In recent years, as so often in the past, we’ve witnessed those at the top sabotaging the pact (simply because they have the means and interest to do so) and now, once again, they’ve undermined their legitimacy to run things.

First, they broke their promise of just deserts, as the distribution of income has become increasingly (and, to describe it accurately, grotesquely) unequal and the tendency toward high concentrations of wealth has returned, threatening to create a new class of plutocratic coupon-clippers. Then, they ended the Great Moderation with speculative decisions that ushered in the worst economic crisis since the First Great Depression. And, now, the promise of using the surplus to create jobs that would raise workers’ pay appears to be falling prey to directing the surplus to other uses: share buybacks and increasing CEO salaries.
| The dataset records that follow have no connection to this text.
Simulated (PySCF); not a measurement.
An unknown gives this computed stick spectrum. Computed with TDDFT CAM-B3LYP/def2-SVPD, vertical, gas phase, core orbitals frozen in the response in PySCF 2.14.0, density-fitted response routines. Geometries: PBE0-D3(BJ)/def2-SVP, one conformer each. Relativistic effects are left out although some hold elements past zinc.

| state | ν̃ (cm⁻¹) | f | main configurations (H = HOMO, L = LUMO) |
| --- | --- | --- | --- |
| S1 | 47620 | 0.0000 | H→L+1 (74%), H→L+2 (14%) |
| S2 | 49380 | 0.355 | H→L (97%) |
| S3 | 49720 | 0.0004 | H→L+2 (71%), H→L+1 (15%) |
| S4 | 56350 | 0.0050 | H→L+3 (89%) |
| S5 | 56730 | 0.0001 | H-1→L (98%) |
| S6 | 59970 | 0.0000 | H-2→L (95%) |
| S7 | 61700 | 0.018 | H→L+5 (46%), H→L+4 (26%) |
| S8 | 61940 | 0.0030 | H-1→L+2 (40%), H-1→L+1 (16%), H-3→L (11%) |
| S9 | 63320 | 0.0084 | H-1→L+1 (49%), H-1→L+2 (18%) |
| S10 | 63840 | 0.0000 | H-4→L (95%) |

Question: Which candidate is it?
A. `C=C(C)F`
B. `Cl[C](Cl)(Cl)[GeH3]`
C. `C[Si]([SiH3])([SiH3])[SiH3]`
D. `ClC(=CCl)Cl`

According to a recent report by Goldman Sachs, stock repurchases will reach $1 trillion this year, up 46 percent from 2017 on the back of tax reform and strong corporate profits. Corporations buying back their own stocks leads to higher stock prices, which is an additional benefit to those who own the stocks—on top of the dividends they regularly receive.

As I explained earlier this year, the top 1 percent owned in 2014 almost two thirds of the financial or business wealth, while the bottom 90 percent had only six percent. That represents an enormous change from the already-unequal situation in 1978, when the shares were much closer: 28.6 percent for the top 1 percent and 23.2 percent for the bottom 90 percent). So, rising stock prices are both a condition and consequence of the obscene levels of inequality that obtain in the United States today.

And who loses? Workers, of course. A recent report from the National Employment Law Project calculated that McDonald’s could have paid each of its 1.9 million workers $4 thousand more a year if it had used the $21 billion it spent between 2015 and 2017 on stock buybacks to reward its workers instead. Starbucks could have given each of its workers a $7-thousand raise. With the money currently spent on buybacks, Lowe’s, CVS, and Home Depot could give each of their workers pay increases of at least $18 thousand a year.

But they’re not. Instead, corporations are using their enormous profits to repurchase their own stocks and, in addition, rewarding their executives with enormous pay increases.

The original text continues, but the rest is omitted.